You are viewing a plain text version of this content. The canonical link for it is here.
Posted to commits@carbondata.apache.org by ra...@apache.org on 2019/01/08 07:29:04 UTC
carbondata git commit: [CARBONDATA-3221] Fix the error of SDK don't
support read multiple file from S3
Repository: carbondata
Updated Branches:
refs/heads/master 45951c763 -> c0ba982e6
[CARBONDATA-3221] Fix the error of SDK don't support read multiple file from S3
SDK reader is ok with filter, but when we read data without filter, the ((CarbonInputSplit) inputSplit).getDetailInfo().getBlockFooterOffset() will be 0 and
FileReader reader don't closed after readByteBuffer in org.apache.carbondata.hadoop.util.CarbonVectorizedRecordReader#initialize, so we should invoke finish after readByteBuffer
This closes #3051
Project: http://git-wip-us.apache.org/repos/asf/carbondata/repo
Commit: http://git-wip-us.apache.org/repos/asf/carbondata/commit/c0ba982e
Tree: http://git-wip-us.apache.org/repos/asf/carbondata/tree/c0ba982e
Diff: http://git-wip-us.apache.org/repos/asf/carbondata/diff/c0ba982e
Branch: refs/heads/master
Commit: c0ba982e61ba5393168f8664b87ee27cd249d1ca
Parents: 45951c7
Author: xubo245 <xu...@huawei.com>
Authored: Fri Jan 4 16:53:48 2019 +0800
Committer: ravipesala <ra...@gmail.com>
Committed: Tue Jan 8 12:58:56 2019 +0530
----------------------------------------------------------------------
.../carbondata/examples/sdk/SDKS3Example.java | 55 +++++++++++++++-----
.../util/CarbonVectorizedRecordReader.java | 1 +
2 files changed, 43 insertions(+), 13 deletions(-)

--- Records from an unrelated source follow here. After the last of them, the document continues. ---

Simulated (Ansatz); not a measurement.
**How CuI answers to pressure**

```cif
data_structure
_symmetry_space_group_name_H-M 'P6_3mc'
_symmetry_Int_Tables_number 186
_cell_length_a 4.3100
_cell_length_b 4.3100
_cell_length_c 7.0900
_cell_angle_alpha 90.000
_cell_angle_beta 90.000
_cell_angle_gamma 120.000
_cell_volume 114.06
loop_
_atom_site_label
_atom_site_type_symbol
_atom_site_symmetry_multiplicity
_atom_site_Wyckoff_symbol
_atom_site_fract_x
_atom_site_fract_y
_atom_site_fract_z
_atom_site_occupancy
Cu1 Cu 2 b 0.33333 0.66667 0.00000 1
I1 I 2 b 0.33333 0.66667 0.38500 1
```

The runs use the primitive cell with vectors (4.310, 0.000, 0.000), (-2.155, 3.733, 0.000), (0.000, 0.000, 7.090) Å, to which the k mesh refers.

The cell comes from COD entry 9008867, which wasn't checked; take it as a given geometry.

----------------------------------------------------------------------
http://git-wip-us.apache.org/repos/asf/carbondata/blob/c0ba982e/examples/spark2/src/main/java/org/apache/carbondata/examples/sdk/SDKS3Example.java
----------------------------------------------------------------------
diff --git a/examples/spark2/src/main/java/org/apache/carbondata/examples/sdk/SDKS3Example.java b/examples/spark2/src/main/java/org/apache/carbondata/examples/sdk/SDKS3Example.java
index f9eae9e..33642bf 100644
--- a/examples/spark2/src/main/java/org/apache/carbondata/examples/sdk/SDKS3Example.java
+++ b/examples/spark2/src/main/java/org/apache/carbondata/examples/sdk/SDKS3Example.java
@@ -33,6 +33,10 @@ import org.apache.hadoop.conf.Configuration;
import org.apache.hadoop.fs.s3a.Constants;
import org.apache.log4j.Logger;
+import static org.apache.hadoop.fs.s3a.Constants.ACCESS_KEY;
+import static org.apache.hadoop.fs.s3a.Constants.ENDPOINT;
+import static org.apache.hadoop.fs.s3a.Constants.SECRET_KEY;
+
/**
* Example for testing CarbonWriter on S3
*/
@@ -41,7 +45,7 @@ public class SDKS3Example {
Logger logger = LogServiceFactory.getLogService(SDKS3Example.class.getName());
if (args == null || args.length < 3) {
logger.error("Usage: java CarbonS3Example: <access-key> <secret-key>"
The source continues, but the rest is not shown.